November 10, 2008
November 10, 2008
On October 7, 2008, the President signed Public Law 110-350, which extends for one year the authorities contained in the Ensuring Continued Access to Student Loans Act (ECASLA). By signing this law, the President reinforced the Administration's strong commitment to providing students and families with every opportunity to obtain federally guaranteed loans to help pay college expenses.
As many know, the U.S. Department of Education (the Department), in collaboration with the U.S. Department of the Treasury and the Office of Management and Budget, has implemented two programs – the Purchase of Participation Interests (PPI) Program and the Loan Purchase (“Put”) Program. Both programs are working exceedingly well. To date, the Department has purchased $8.7 billion in participation interests and has purchased approximately $62 million in loans through the Put Program.
However, additional action is needed to help ensure students have continued access to federal student loans. The continued tightening of the credit markets has created conditions making it difficult for lenders to secure needed private capital. These conditions have generated concern among students and families, schools, and lenders about the availability of federal guaranteed loans for the 2009-10 academic year. Schools are also in the process of securing commitments from lenders for the next school year.
For these reasons, I am announcing several additional actions the Department is taking to ensure that students and families will have access to loans in the 2009-10 academic school year. Our goals in taking these actions are to:
- Ensure availability of federal student loans for the 2009-10 school year;
- Uphold the public/private partnership in the federal student loan program;
- Protect taxpayer interests by adding no net costs to the Federal Government; and
- Provide the liquidity and support needed to stabilize the student loan marketplace.
Therefore, the Department will replicate the successful PPI and Put Programs for the 2009-10 academic year. The current PPI and Put Programs for the 2008-09 school year will terminate as provided for in the Master Agreements between Federal Family Education Loan (FFEL) Program lenders and the Department. In addition, I am announcing a new program designed to provide longer-term stability in the federal student loan marketplace through the development of a private market financing vehicle.
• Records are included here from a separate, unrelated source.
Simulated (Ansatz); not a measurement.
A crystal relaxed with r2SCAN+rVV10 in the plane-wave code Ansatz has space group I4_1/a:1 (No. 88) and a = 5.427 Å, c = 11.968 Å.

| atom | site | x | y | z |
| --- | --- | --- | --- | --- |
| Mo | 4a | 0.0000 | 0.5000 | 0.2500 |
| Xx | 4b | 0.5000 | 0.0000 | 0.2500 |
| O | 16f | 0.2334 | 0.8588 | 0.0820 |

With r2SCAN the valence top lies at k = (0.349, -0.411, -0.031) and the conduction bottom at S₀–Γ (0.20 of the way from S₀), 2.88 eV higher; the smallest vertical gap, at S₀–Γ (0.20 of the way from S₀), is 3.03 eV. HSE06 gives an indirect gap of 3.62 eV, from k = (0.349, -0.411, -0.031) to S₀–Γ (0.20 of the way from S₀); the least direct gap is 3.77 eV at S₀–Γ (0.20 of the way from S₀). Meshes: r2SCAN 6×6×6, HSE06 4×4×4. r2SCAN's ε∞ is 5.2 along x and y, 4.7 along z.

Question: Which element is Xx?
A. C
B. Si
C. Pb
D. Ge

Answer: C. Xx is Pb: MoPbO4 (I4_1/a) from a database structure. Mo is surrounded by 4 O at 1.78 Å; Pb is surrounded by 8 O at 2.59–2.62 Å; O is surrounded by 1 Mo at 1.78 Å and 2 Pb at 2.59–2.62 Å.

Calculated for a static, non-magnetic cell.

Replication of PPI and Put Programs for 2009-10 Loans
The Department will publish in the Federal Register the terms and conditions on which the Department will purchase FFEL Program loans (the Put Program) and participation interests in loans (the PPI Program) originated for the 2009-10 academic year. We anticipate that the terms and conditions for these programs will closely mirror those for the current year’s programs, though the pricing and terms of these programs may need to be refined in order to ensure that they result in no net cost to the Federal Government.
In the Put Program, lenders will have the option to finalize the sale of a loan or loans to the Department as late as September 30, 2010. Thus, a lender that completes the disbursement of a loan for the 2009-10 academic year can hold and service that loan until September 30, 2010. This option continues to provide an opportunity for lenders to finance and keep loans in the event that capital markets improve, and is designed to protect against losses on new loans for an additional year.
Also, the Department will replicate the PPI Program. These participation interests will be held by the Department until September 30, 2010. As in the current program, 2009-10 academic year loans originated by FFEL Program lenders will be put into short-term participation facilities. No later than the expiration of the program on September 30, 2010, the lender may refinance the loans in the private financial market and redeem the Department’s participation interest, or it may sell the loans to the Department under the Put Program.
The Conduit – A Private Market Financing Vehicle
Credit markets remain stagnant, and the effects are felt most acutely in those markets with unsecured consumer debt such as student loans. We estimate that approximately $130 billion of eligible academic year 2003 to academic year 2007 student loans remain on bank balance sheets and tied to auction rate securitizations. Capital markets have been unable to generate sufficient funds at prices that will ensure student loans are made for the 2009-10 academic year.
In order to address this situation, the Department intends to provide liquidity support to one or more conforming Asset-Backed Commercial Paper (ABCP) conduit(s) to purchase FFEL Program loans. These ABCP conduits will purchase FFEL Program loans, providing longer-term stability to the guaranteed student loan marketplace. The Department intends to make all fully disbursed, non-consolidation FFEL loans awarded between October 1, 2003, and July 1, 2009, eligible for this program. An eligible lender trustee creates a pool called a conduit, to which other lenders transfer ownership of their student loans. This conduit issues commercial paper to sell, backed by the loans in the pool. After private investors purchase the commercial paper, student lenders would be paid out of the amounts received from these investors. The Department will provide liquidity to the facility by entering into forward purchase commitments with these eligible lender trustees, whereby the Department promises to purchase, at a date in the future, eligible student loans at a prearranged price if the commercial paper that has been issued by the conduit cannot be reissued or “rolled” at maturity and the conduit does not have sufficient cash to repay commercial paper investors.
The Department continues to refine the pricing and the terms of these programs to ensure that they will meet the legal obligation of no net cost to the Federal Government. The Federal Register Notice for these programs will include the final prices, terms, and conditions, as well as the Administration’s methodology for determining cost neutrality.
The Department has also taken the steps necessary to ensure the Lender-of-Last-Resort Program is ready should it be needed. Further, in recent months, the Department has expanded its capacity in the Direct Loan Program. These measures, along with the new ECASLA programs, will ensure that students and families are able to obtain FFEL Program loans for the 2009-10 academic year and beyond.